Common misapplication: Assuming that controlling for one confounder is enough. There may be many; unmeasured confounding can remain. Second misapplication: Dismissing every correlation as confounded. Some associations are causal. The move is to think through confounders and test or control, not to give up on causal inference.
Netflix's culture of A/B testing and experimentation is designed to avoid confounding: by randomising who gets a feature, they balance confounders (segment, engagement, geography) across treatment and control. Hastings has emphasised that intuition and correlation are not enough — you need experiments to infer cause. That is confounding awareness in practice.

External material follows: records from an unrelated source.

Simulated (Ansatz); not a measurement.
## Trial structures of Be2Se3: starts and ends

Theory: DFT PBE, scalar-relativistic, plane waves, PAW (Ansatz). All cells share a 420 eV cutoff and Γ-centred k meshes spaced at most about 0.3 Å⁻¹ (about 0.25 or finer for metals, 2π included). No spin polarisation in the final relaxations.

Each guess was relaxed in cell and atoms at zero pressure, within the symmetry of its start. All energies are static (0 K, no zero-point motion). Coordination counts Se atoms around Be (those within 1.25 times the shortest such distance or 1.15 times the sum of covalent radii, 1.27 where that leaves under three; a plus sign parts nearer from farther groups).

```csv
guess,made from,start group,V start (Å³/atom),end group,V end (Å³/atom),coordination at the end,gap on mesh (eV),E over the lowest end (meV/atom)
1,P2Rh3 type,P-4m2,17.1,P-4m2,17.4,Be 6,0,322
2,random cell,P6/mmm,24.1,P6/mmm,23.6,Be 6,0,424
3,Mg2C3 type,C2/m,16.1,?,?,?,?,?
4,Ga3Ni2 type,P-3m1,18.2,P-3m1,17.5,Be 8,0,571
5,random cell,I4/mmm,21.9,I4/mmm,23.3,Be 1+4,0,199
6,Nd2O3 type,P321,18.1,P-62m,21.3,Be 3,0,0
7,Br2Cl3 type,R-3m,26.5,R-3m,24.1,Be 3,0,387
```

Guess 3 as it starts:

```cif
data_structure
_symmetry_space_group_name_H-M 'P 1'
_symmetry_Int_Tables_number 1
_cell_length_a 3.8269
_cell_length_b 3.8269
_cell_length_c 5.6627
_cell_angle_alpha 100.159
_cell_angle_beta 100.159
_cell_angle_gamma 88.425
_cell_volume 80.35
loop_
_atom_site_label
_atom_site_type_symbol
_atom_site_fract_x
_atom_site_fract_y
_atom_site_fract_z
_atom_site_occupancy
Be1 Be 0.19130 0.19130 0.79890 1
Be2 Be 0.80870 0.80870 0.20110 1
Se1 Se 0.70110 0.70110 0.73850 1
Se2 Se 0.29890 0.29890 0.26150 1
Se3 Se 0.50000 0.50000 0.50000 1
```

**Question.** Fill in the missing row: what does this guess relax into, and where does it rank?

Amazon runs thousands of experiments; the default is to test, not to infer from observational data. Bezos's insistence on "disagree and commit" and on data-driven decisions includes the expectation that causal claims are backed by experiments or by explicit control for confounders. Avoiding confounded inference is part of scaling decisions correctly.
Section 6
Visual Explanation
Confounding: Z causes both X and Y, so X and Y are correlated without X causing Y. Control for Z or randomise X to infer cause.
Section 7
Connected Models
Confounding sits with models about cause, evidence, and bias. The grid below shows what reinforces it, what creates tension, and what it leads to.
Reinforces
Correlation vs Causation
Correlation does not imply causation because confounding (and reverse cause, selection) can produce correlation. Confounding is one of the main reasons we need more than association to infer cause. The two models are paired: correlation is observed; confounding explains why it can be misleading.
Reinforces
Randomized Controlled Experiment
Randomisation assigns treatment independently of confounders, so on average the groups are comparable. That is why RCTs are the gold standard for causal inference — they eliminate confounding by design. Confounding is what you're trying to avoid; RCTs are how you avoid it.
Tension
Selection Bias
Selection bias is when who is in the sample (or who gets the treatment) is related to the outcome. It can look like confounding: a third factor (selection) drives both "treatment" and outcome. The tension: both produce non-causal association; the fix may be design (randomise, include all) or analysis (control, weight).
Tension
Simpson's Paradox
Simpson's paradox is when a trend reverses when you stratify by a third variable. That variable is often a confounder: it's associated with both X and Y, and ignoring it gives the wrong sign or magnitude. Controlling for the confounder can reverse the conclusion — so confounding and Simpson's paradox are closely linked.
Section 8
One Key Quote
"If you torture the data long enough, it will confess to anything. But the confession may be confounded."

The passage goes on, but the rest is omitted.